TAC Bookshelf: Rome, From Bread and Circuses to Exhaustion

The Fall of the Roman Empire: Just a little light reading from our contributors this week.
tac bookshelf

Gilbert Sewall, contributor: I am teaching a course this autumn titled “The Fall of the Roman Empire.” On this account, I am rereading bits of Juvenal’s Satires and Marcus Aurelius’s Meditations, and pages from Edward Gibbon’s masterwork, The Decline and Fall of the Roman Empire.

The 18th-century English historian Gibbon—no friend of religion and partial to antique culture—famously declared at the end of volume three, “I have described the triumph of barbarism and religion.” And there is no question that Christianity, and much later the crush of Germanic tribes, dispossessed the western empire. But there’s more to the story, which continues with the advance of Islam and ends only with the Battle of Tours and Charlemagne. When does Roman decline begin? In Juvenal, writing during the 2nd century, we encounter a sardonic, thrill-hungry, plutocratic metropolis with a mood strikingly similar to vanguard cities today. Imperial Romans lived for bread and circuses, Juvenal complained, decrying erosion of republican simplicity and civic duty. And of power, he asked: who will guard the guardians?
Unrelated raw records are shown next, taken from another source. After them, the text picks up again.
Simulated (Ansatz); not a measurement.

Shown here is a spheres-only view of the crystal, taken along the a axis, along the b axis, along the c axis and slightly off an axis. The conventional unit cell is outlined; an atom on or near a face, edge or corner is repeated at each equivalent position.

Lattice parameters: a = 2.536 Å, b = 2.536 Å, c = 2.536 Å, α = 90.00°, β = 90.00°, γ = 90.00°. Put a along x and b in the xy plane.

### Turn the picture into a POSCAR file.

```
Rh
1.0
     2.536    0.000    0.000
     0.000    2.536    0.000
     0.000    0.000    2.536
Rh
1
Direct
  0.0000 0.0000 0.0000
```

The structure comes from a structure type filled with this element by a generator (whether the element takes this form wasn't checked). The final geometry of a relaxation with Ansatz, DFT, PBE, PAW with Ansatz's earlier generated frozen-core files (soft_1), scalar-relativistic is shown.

In Marcus Aurelius, three generations later, there’s a sense of limits, resignation, and exhaustion. “Look back over the past, with its changing empires that rose and fell, and you can foresee the future too,” he muses. His philosophic goal is to make peace with circumstances and human nature outside his control. Relativism, skepticism, and doubt have entered the picture. “Everything we hear is an opinion, not a fact. Everything we see is a perspective, not the truth.” Lives resemble the “miserable servitude of ants, scampering of frightened mice.” Marcus does not see man as the measure of all things but beholds a vast, inexplicable universe. “Asia and Europe: distant recesses of the universe. The ocean: a drop of water. Mount Athos: a molehill. The present: a split second in eternity. Minuscule, transitory, insignificant.” Still, for Marcus, life is very much worth living: “When you arise in the morning think of what a privilege it is to be alive, to think, to enjoy, to love.” He concludes with good advice then and now: “The object of life is not to be on the side of the majority, but to escape finding oneself in the ranks of the insane.”